Ma'am, I apologize - I did not mean it as an insult. I certainly don't feel threatened. What I meant by my statement was that some take a stand for what is important to them, and others don't. I am just as passionate about attempts to seculalize/atheize our state, about the slaughter of millions of innocents, as I am about the preservation of our history, and in my belief that Southern actions were legal remedies to a defect in the federal relations with other states in a voluntary union without delegated powers to prohibit secession.
To that end, I firmly believe that my ancestors, and millions of other Southerners were not traitors - they did not owe allegiance to the union and they did not receive protection from it. I simply think that revisionists have whitewashed history to portray Northerners as saints and Southerners as racist bigots.
I've lived here all my life, and the most racist people I have met have alway been transplanted yankees. One moved into our neighborhood, and asked my wife and how how to prevent blacks from moving next door. He didn't know that I moved next door to a very sweet black lady and her children, nor did he know about the other black families near us. I simply told him if he wanted to avoid blacks to move back north.
You are still mischaracterizing the issue I think.
It's not at all that I'm not willing to stand up for what is important to me, it's that the 1956 flag is not that important to me, or to most people in Georgia.

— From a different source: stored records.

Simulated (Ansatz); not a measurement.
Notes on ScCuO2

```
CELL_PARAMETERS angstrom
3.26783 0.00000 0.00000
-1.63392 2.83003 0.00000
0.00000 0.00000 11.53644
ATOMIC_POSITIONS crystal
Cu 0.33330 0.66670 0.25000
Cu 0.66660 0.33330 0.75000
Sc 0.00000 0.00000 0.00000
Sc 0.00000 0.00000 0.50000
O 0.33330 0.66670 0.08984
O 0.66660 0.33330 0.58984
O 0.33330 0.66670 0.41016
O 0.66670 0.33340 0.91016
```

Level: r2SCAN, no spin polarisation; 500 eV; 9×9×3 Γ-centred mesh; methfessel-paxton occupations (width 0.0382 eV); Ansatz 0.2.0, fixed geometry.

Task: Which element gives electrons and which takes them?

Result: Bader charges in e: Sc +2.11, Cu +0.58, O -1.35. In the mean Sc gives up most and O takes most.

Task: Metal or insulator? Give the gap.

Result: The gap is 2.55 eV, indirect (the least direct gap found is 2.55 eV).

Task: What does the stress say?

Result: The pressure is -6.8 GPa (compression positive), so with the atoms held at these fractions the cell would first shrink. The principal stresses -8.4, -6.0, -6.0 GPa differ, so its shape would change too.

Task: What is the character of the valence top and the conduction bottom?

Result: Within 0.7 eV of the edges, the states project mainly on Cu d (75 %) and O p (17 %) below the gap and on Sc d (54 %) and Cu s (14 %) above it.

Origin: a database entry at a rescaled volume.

I like the current flag. It honors our ancestors without the negative connotations of the Battle Flag.
I heard a man on the radio the other day who is trying to change the image of the swastika. He says it was used as a religious symbol by certain sects for centuries before it was adopted as the Nazi symbol. The CBF doesn't have negative associations for you, but unfortunately it does for many people, including possibly your next door neighbors.